"But if I say, 'I will not mention his word or speak anymore in his name,' his word is in my heart like a fire, a fire shut up in my bones. I am weary of holding it in; indeed, I cannot."--Jeremiah 20:9 Like I shared in my last post, this past weekend, I attended our church's women's retreat. It was at one of my favorite sites, the weather was beautiful, and I was surrounded by wonderful ladies. Despite barely arriving on time (with the van's transmission going out after we turned into the campground!), getting locked out of our room, and sleeping little, the Lord is still Lord and I was blessed to see Him moving in so many women.
But as I look back at the weekend, I think God's biggest lesson and message for me personally came as we were turning right while exiting the freeway on the way home. I was sitting in the back seat when my friend, the driver, got off. Now I knew that there were signs on the off ramp that said "No right turn on red light." I debated as to whether or not I should mention it. I thought she might be offended if I told her. What if she thought I distrusted her driving? You know what people think of back seat drivers!
While I was busy deliberating, she made the turn on the red. Oops...too late, I thought. As I was thinking that maybe she would be fortunate enough to get away with it, she looked into her rear view mirror and saw the cop car flashing his lights at her. Nope, no such luck. You can imagine how awful I felt when he gave her a ticket for that moving violation.
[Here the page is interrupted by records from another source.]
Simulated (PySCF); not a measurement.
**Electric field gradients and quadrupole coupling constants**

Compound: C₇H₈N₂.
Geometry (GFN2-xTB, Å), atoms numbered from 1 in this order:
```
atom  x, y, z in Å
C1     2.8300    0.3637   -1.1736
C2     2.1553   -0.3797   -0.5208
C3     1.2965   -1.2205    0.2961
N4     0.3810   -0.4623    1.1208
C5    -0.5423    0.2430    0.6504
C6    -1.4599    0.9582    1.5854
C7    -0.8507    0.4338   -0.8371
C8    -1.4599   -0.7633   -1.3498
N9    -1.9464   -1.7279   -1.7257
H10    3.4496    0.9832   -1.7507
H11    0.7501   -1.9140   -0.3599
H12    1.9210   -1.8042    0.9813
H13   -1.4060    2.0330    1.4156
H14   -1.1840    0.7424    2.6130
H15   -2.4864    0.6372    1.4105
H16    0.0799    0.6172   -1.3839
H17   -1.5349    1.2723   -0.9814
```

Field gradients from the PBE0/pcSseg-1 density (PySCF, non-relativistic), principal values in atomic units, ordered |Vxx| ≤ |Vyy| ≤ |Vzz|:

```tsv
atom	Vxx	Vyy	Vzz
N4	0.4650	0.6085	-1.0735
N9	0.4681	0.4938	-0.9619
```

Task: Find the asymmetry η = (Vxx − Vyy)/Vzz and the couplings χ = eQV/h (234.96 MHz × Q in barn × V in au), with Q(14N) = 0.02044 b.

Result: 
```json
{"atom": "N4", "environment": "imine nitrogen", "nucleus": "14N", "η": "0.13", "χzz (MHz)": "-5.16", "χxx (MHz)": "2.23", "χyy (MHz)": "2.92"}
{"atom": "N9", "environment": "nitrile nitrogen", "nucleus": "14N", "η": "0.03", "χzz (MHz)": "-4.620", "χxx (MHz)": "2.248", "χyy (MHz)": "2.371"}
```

All night after I got back home, I felt remorse and guilt. Why didn't I speak up? Because of my fear, I did not say anything. And as a result, she must bear the cost. For me, that was the worst part of it.
I knew that all this could have been avoidable, but it was too late. I couldn't change anything now. I brought it before the Lord and asked Him what I could learn from this experience. (Maybe it could ease the guilt I was feeling!)
How many times have you and I known that we should speak up on his behalf...but we don't? Maybe it's telling someone about Jesus. Maybe it's sharing wisdom that would help them to avoid poor choices in the future. Maybe it's saying a word of loving correction to keep them from straying off the path. Whatever it is, I'm sure that we all have those times when we know that we should say something, but because of fear, we don't.
The lesson that God shared with me as I was reflecting on this incident was this: If He gives me a message to share or a word to speak and I do not say it, I am living in disobedience before Him. I will be held accountable for my sin of omission. But the bigger lesson He wanted to teach me was this: Not only will I be guilty of disobedience, the other person will have to pay for it too.
If I do not speak up and share my faith when God gives me the opportunity and the other person enters into eternity without hearing the gospel, they will have to pay for it with an eternity in hell. If I do not share what God has taught me to others who need it, they may have to suffer through unnecessary pain to learn those same lessons. If I do not correct my children, they will have to bear the consequences of their poor choices.
Now, this is not to say that I am entirely to blame or am completely at fault. The other person has choices too. But I do need to also realize that my inaction also has consequences on others. Now, my friend will have to either pay a fine, spend her time in traffic school, or bear the consequences of having this on her driving record. Yes, as the driver, she does bear responsibility too. But I also know that I could have helped to prevent it.
This is a big lesson for me right now. As I have been starting Mom University, there have been times when I wondered, "Should I write this? Should I say something about this?" I question God's direction and message for me. Usually, I must admit, it is fear that keeps me from speaking out. You are my dear friends and I don't want to step on any toes!
But this lesson has taught me that maybe, somewhere, someone needs to hear what the Lord wants me to say. I tend to think about myself, about how I would look, or how others would perceive me. My focus is entirely on the wrong thing. Instead, I need to focus on God, what He wants me to say, and on the welfare of others. When I do, the Lord will help me to say those hard things when I would much rather stay silent.
This weekend at the retreat, we talked about the spiritual battle that is invisible yet very real. Satan uses that fear to his advantage to keep us from stepping out in faith to do those things that the Lord wants us to do. Though we might think we are safe, we are actually only allowing our faith to be crippled. And when our faith is crippled, we will not step up or speak out.
After a time of repentance, I felt a peace in my heart and a renewed desire to move forward in my faith. No, I can't change that citation for my friend. But I pray that when I am tempted to keep quiet, this incident will remind me that there are consequences---and some of more eternal significance than a driving ticket.